Canada and EU announce critical minerals alliance

By Sadie-Rae Werner, D’Arcy White, Gajan Sathananthan, Alan Kenigsberg for Osler
01/29/20 – BOSTON, MA. -Hogli Zhu, assistant professor of mechanical and industrial engineering, works in her lab on Jan. 29, 2020. Zhu created a bio-inspired membrane using wood-derived nanofibers for large-scale batteries. Photo by Ruby Wallau/Northeastern University

Author(s): Sadie-Rae Werner, D’Arcy White, Gajan Sathananthan, Alan Kenigsberg

Jun 23, 2021

On June 14, 2021, Canada and the European Union (EU) announced a new strategic partnership around critical mineral supply chains. This announcement comes out of the recent Canada-EU Leaders’ Summit and may create new avenues for Canadian corporations to capitalize on business opportunities in the European single market. It is also indicative of the growing role that geopolitical tensions are playing in institutionalizing bilateral relationships in international trade.

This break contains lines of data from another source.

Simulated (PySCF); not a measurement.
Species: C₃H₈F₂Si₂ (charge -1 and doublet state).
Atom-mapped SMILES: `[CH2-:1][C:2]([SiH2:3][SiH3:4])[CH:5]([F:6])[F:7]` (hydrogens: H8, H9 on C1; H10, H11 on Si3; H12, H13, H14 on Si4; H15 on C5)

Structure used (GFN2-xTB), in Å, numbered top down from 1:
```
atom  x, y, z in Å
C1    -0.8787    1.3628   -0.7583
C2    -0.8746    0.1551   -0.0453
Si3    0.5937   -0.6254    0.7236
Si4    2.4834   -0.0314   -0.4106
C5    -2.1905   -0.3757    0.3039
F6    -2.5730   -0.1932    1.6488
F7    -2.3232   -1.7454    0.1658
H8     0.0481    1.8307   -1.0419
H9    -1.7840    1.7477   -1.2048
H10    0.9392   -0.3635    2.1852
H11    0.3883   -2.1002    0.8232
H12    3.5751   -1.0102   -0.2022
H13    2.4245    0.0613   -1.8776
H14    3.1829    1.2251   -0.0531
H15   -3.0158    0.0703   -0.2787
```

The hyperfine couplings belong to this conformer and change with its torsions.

With the global economy transitioning to a low-carbon and more digitized model, the partnership represents an attempt by the Canadian and EU governments to secure supply chains for minerals and metals that will be critical to advanced manufacturing. In doing so, both countries are notably trying to diversify their economic reliance away from countries such as China, which had previously supplied some 98.5% of the EU’s rare earth elements and remains a key export destination for Canadian raw materials, and towards more traditional allies. At the joint press conference following the Leaders’ Summit, European Commission President Ursula von der Leyen expressly stated that such diversification was one of the EU’s main goals of the partnership.

The partnership comes after reports from earlier in the year suggested that China had discussed restricting its rare earth mineral exports to countries that it deems a threat to its national security, highlighting this potential supply chain vulnerability.

The partnership also follows the launch of the European Commission’s Critical Raw Materials Action Plan in September 2020, which focused on ensuring resilient critical materials supply chains and included Canada in a list of “resource-rich countries” with “large untapped potential for building sustainable and responsible partnerships”.

In announcing the strategic partnership, President von der Leyen also expressed the partners’ joint hopes that the partnership will promote sustainability, reduce environmental harm, and increase transparency around labour conditions. Moreover, the partnership’s framework, which was released on June 21, 2021, indicates that collaboration on science, technology and innovation, as well as on building environmental, social and governance standards, will be core areas for the parties to work together. This is in addition to the partnership’s overarching goal of building resilient and integrated raw materials value chains. The proposed framework for the strategic partnership is set out below.


Framework for a strategic partnership on raw materials


Overarching goal
To advance the value, security, and sustainability of trade and investment into resilient raw materials and downstream value chains across both Canada and the EU




Integration of Canada-EU raw materials value chains Science, technology and innovation collaboration Environmental, social, and governance (ESG) criteria, and standards



Bring investors (including downstream industry end-users of critical raw materials) and raw material project proponents together, share information on opportunities, and identify and leverage private and public investment into a pipeline of projects at various stages of the raw material value chain. Collaborate with industry and other stakeholders to advance critical raw materials supply chain research and innovation, including extraction and processing from low footprint, economic ore deposits to low waste streams, supporting end-to-end value chain sustainability and circularity. Lead by advancing world-class ESG credentials in a Canada-EU integrated critical raw material value chain, while advocating in multilateral fora for strong and effective international practices.

Source: Policy and strategy for raw materials | Internal Market, Industry, Entrepreneurship and SMEs (

Along with the Comprehensive Economic and Trade Agreement (CETA), which has governed trade between Canada and the EU since 2017, this new partnership may usher in a variety of new opportunities for Canadian companies looking to expand their presence in the European single market, especially in the extractive sector. While the details of how the partnership will be implemented are unclear at this time, businesses with expertise in supply chain logistics, sustainability consulting, and resource extraction should remain alert for any incoming bilateral incentives that may follow from the objectives outlined in the table above.